Take these seven days that will culminate in the likely chaos of a derby with Chelsea. If it’s difficult not to wonder how bad the atmosphere would have been around the London Stadium had they gone into this game with five opening defeats, and whether the furious protests of last season would have returned, it’s much more difficult figuring out how they ended that dismal run at four, beating Everton 3-1 at Goodison Park.

Manuel Pellegrini’s West Ham had previously been so poor that such a result – and spirited performance – was almost unimaginable. It almost came out of nowhere, just like Andriy Yarmolenko’s goal. There was little logic to it.

Then again, that at least conforms to some kind of pattern at West Ham. There aren’t too many decisions taken there with an overarching logic behind them, so it’s probably inevitable it extends to results from time to time.

Manuel Pellegrini left lucrative Chinese job to join West Ham
Manuel Pellegrini left lucrative Chinese job to join West Ham (Getty)

That isn’t the most sustainable strategy, though, which is where the biggest questions about this regime remain.

Some in football have long wondered whether, pound for pound, they’re “the worst run club in the country”. A side of such resources, based in such an advantageous football location, really shouldn’t keep having these problems – and shouldn’t have started the season in this way, that have already led to furious dressing-room dressing-downs led by Mark Noble.

It does of course go way beyond there. There are by now copious anecdotes that portray the nature of the Sullivan-Gold ownership – with complaints about leaks and Jack Wilshere’s wholly predictable injury on wages like his just the latest elements of farce – but there is a serious point behind it all, that touches on how clubs should be run.
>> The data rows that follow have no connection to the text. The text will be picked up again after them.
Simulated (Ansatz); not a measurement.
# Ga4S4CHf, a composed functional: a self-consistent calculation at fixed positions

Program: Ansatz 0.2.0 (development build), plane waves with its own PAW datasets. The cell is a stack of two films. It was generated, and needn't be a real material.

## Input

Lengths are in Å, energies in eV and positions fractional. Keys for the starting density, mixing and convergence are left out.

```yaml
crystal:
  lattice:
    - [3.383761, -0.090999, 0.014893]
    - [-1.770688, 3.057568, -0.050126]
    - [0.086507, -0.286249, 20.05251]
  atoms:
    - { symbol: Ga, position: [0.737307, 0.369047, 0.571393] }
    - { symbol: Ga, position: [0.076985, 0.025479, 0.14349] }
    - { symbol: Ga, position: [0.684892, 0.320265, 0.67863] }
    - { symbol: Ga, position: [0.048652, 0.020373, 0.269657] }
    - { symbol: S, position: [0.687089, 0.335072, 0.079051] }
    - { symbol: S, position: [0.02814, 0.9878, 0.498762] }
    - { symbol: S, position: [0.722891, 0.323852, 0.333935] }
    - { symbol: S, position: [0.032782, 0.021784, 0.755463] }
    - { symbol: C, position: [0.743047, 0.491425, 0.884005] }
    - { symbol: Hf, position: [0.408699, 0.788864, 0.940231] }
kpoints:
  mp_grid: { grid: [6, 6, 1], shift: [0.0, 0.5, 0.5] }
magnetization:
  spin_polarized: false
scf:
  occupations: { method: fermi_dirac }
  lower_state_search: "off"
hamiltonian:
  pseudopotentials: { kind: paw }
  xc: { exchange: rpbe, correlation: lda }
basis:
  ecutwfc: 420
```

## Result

As that same figure who knows the club so well says, one of the major problems at West Ham is that there’s “no working template”, no defined view of what they are, and thereby no base to work from.

They should be a mid-table club now imposing a defined style of play that would ideally involve a few hallmarks from their history, but there’s no sense of that. It’s all so vague and undefined.

That’s always going to be the case if you’re effectively making key decisions from your house, as many say of David Sullivan.

“The clubs with a strong template run the smoothest… an awareness of the strengths of your current foundation, married to a strong understanding of the player profiles that will progress your club. Some clubs sign players but who are somewhat irrelevant for the situation they’re in. They just don’t know what they are.”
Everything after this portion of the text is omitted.